Race Discrimination Commissioner Tim Soutphommasane’s rush to depict all Muslims as victi

Race Discrimination Commissioner Tim Soutphommasane’s rush to depict all Muslims as victims leads to an unpleasant double standard at times. Source: News Corp Australia

IN 2007 I interviewed, among others, Labor frontbencher Tony Burke for my monograph Islam in Australia, which was published later that year by the British think-tank Policy Exchange. At the time, a number of Australian Muslims had been charged with conspiracy to commit terrorist acts in NSW and Victoria following Operation Pendennis. Multiple convictions followed trials in Sydney and Melbourne. Some found guilty are still serving prison terms.

At the time, Burke estimated that about 10 per cent of the voters in his seat of Watson in southwest Sydney were Muslim. Nearly a decade later, the figure is closer to 20 per cent.

In response to a question as to what message should be given to the leadership of the Muslim communities in his electorate, Burke replied: “Under no circumstances should they promote a victim mentality. I view a victim mentality as being a self-fulfilling prophecy and a dangerous hole that politicians can fall in when trying to get an extra round of applause for a speech ... My message is always about cultivating leadership, cultivating success and using that as the motivator.”

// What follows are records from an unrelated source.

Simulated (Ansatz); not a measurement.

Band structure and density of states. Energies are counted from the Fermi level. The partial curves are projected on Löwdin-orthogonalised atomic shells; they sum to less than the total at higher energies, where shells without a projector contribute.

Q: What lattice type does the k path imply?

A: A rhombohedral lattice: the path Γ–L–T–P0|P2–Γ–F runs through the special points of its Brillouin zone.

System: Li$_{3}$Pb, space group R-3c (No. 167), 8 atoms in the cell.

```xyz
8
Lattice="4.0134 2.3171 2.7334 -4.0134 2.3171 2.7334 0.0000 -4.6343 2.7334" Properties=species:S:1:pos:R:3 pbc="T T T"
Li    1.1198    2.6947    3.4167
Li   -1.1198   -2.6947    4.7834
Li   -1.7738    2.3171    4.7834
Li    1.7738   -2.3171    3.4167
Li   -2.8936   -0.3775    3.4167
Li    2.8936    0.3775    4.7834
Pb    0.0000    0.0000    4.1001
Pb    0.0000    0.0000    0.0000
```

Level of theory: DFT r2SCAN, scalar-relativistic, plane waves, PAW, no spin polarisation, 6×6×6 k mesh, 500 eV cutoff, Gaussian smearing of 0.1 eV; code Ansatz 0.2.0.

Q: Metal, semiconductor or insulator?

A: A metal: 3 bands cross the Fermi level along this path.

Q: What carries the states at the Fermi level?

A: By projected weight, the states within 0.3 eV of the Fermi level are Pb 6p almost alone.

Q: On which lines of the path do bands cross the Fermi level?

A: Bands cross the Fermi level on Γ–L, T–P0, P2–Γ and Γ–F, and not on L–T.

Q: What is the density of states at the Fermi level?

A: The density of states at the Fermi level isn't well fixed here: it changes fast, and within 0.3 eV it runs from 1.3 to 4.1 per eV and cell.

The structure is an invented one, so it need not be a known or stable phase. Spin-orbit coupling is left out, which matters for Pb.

Burke’s message is as valid today as it was seven years ago. This is understood by prominent Muslim Australians such as Jamal Rifi who is promoting the success of his rugby league club, the Canterbury-Bankstown Bulldogs, in the lead-up to tomorrow’s grand final. Writing in The Daily Telegraph this week, Rifi commented that the Bulldogs, which have a significant support base within the Muslim communities in Sydney, “have already united a fractured community in ways politicians could only dream of”.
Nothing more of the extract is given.